We have a problem when using a global store that looks like a bootstrap problem.
The data to be stored in the global store is coming from a Kafka topic, but we need to process (transform) it before storing.
As noted in [KAFKA-7663] Custom Processor supplied on addGlobalStore is not used when restoring state from topic - ASF JIRA this cannot be done directly:
- read from topic → transform → store in global store (doesn’t work!)
Hence we introduced an intermediate topic:
- read from topic → transform → write to intermediate topic
- read from intermediate topic → store (unchanged) in global store
The problem we have now is that the intermediate topic is not there yet when the global store is initialized in the global stream thread. More concretely we see a
org.apache.kafka.streams.errors.StreamsException: There are no partitions available for topic <name of intermediate topic> when initializing global store <name of global store>
Is there any way to postpone this initialization of the global store to the moment after the intermediate topic (and its partitions) are created?
For the pattern you describe, you should create the topic manually before you start you program. In the end, it’s considered a user topic (cf: Managing Streams Application Topics | Confluent Documentation).
How do you create the topic atm?
I tried both
At least in other cases kstream.repartition() results in the automatic creation of the repartition topic. Here, it just seems to be created too late, i.e. after the global stream thread already tries to find partition info about it. So the application is shutting down before the topic is created.
To create the topic manually is exactly what we try to avoid. We see it more as an internal topic as it is just serving as the necessary intermediate topic between the transformation and the global store, similar to all these changelog and (other) repartition topics.
The “issue” is that
StreamsBuilder#globalTable() assumes the topic exists on startup – it’s considered a user topic and must be created upfront.

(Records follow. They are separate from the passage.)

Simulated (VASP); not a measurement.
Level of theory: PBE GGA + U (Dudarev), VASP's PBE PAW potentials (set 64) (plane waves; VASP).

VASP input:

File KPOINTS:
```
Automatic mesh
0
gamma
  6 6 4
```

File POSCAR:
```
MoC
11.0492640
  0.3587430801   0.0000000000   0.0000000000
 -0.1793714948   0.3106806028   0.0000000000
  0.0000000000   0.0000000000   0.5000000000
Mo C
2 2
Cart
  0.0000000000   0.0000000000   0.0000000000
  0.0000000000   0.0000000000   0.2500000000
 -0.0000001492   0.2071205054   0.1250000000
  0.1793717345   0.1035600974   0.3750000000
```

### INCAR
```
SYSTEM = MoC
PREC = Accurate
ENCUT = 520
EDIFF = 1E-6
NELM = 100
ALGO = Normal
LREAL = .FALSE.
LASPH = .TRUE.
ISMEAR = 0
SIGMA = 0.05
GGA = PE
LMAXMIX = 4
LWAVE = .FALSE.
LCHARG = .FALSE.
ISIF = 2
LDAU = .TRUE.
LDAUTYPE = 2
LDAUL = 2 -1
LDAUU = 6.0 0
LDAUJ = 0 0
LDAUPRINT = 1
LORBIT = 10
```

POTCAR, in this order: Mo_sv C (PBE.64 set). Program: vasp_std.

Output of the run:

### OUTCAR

If the topic is created, you can use
KStream.to() to write into it. Using
KStream#repartition() would create the topic but as you correctly observed, it would be create only later (in particular when the first rebalance happens).
Feel free to file feature request, but I am frankly not sure atm how it could be addressed given the current setup/design of Kafka Streams.
Thank you Matthias for your answers, if there’s no other way we’ll create the topic upfront.
We won’t file a feature request, in the end the issue popped up because we have to have such an intermediate topic because of the mentioned KAFKA-7663.